30 Augusti 2004

Heuristics and Wikipedia

You know what annoys me about the whole Wikipedia uproar? I’ll tell you what annoys me about it. (You knew I was going to anyway, right?)

We proto-librarians are informed with much fanfare in library school that librarians have a better sense for “source authority and quality” than the average joe, and that the information sources we choose are therefore better than those the average joe chooses when left alone to choose sources.

One would think that a profession that makes sweeping claims like this would spend a lot more time than it does teaching students how to evaluate sources. Leaving that Achilles heel aside, however…

The methods we are taught to evaluate source authority are not binary yes-or-no algorithms, always spitting out the right answer. They are heuristics. I’ll say that again, louder: H-E-U-R-I-S-T-I-C-S. Print versus online publication, peer-reviewed versus not, reputable publisher versus self- or vanity-publishing, number and quality of post-publication reviews, author reputation—these and their like are all heuristics. (Librarians have developed evaluation heuristics for websites, too, in case you were wondering.)

A quick Google definition hunt will give you a fair idea what a heuristic is, if you don’t already know. My off-the-cuff definition: heuristics are quick-and-dirty but often surprisingly effective surrogates for doing extensive spadework on a problem before making a decision. My favorite book on heuristics and the human brain is an eye-opening research-essay collection by Gerd Gigerenzer, Simple Heuristics that Make Us Smart. Find it at a library near you.

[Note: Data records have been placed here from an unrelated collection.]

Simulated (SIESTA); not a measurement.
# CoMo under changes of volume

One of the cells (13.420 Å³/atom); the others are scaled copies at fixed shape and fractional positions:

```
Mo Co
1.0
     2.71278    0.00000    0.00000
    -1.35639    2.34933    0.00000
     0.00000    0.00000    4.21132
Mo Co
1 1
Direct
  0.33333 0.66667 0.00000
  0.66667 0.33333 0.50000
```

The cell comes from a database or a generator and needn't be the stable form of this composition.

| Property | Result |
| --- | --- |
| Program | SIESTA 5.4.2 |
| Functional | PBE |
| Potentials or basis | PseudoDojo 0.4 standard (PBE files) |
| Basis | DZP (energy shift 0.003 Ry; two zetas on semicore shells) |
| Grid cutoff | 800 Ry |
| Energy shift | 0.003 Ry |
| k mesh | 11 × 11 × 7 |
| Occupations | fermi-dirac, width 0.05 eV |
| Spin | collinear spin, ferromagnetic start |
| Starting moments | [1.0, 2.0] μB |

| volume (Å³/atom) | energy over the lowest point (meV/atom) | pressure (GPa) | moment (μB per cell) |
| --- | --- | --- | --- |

The thing about heuristics is that they leak. They fail. They do not weed out everything that needs weeding. They do not include everything that meets acceptable quality guidelines. They can even be gamed, intentionally defeated, by someone who knows what heuristics people bring to the table in a given situation.

That doesn’t mean heuristics are bad; they’re necessary, in fact, because who has all the time in the world? Not to mention that evaluating quality is a fuzzy problem to begin with, not overly amenable to yes-or-no processing. Heuristics are a fine way to attack otherwise intractable problems.

But when we—librarians or ordinary janes—take either the efficacy or the results of our heuristics as gospel (mistaking them for algorithms, I suppose we might call it), we frankly start looking like prize jackasses, and bloody arrogant jackasses to boot. The high-school librarian cited by the anti-Wikipedia journalist (see Many2Many, if you haven’t already) is only the latest example. I could (and do, actually) argue that the famous Sokal hoax demonstrated not so much a failure of human intelligence, but an ordinary and essentially unsurprising failure of human heuristics use. “Well, but it was published in a peer-reviewed publication!” That’s a heuristic too, folks. It fails now and then. Get used to the idea.

Think I’m knocking peer review? I’m not. David’s book got peer-reviewed; I watched the process. It’s a much better book because of the reviewers. But at its base, peer review substitutes somebody else’s reputation and hastily-formed-and-delivered opinion for the wretched and impossible task of going over the author’s work with a microscope. It’s a heuristic. As such, it too fails.

Moreover, heuristics share one key trait with algorithms: unforeseen circumstances can make them outdated. Cling to an outdated heuristic, look even more the jackass. Librarians had to be dragged kicking and screaming away from “All information on the Web is automatically inferior to any information in print!” to “There’s good stuff on the Web, if you know where to look for it and are able and willing to weed out the crud.”

Some librarians haven’t even gotten that far, of course, but they’re jackasses. I’m sorry, they just are.

As for Wikipedia, I included them in my William Morris project for reference class last year. Their article isn’t the best one I found anywhere, but it’s quite competent, and very far indeed from the worst. The worst encyclopedia entry by far, truly craptastical, came from the librarian-drooled-over World Book Encyclopedia.

As I said—heuristics leak.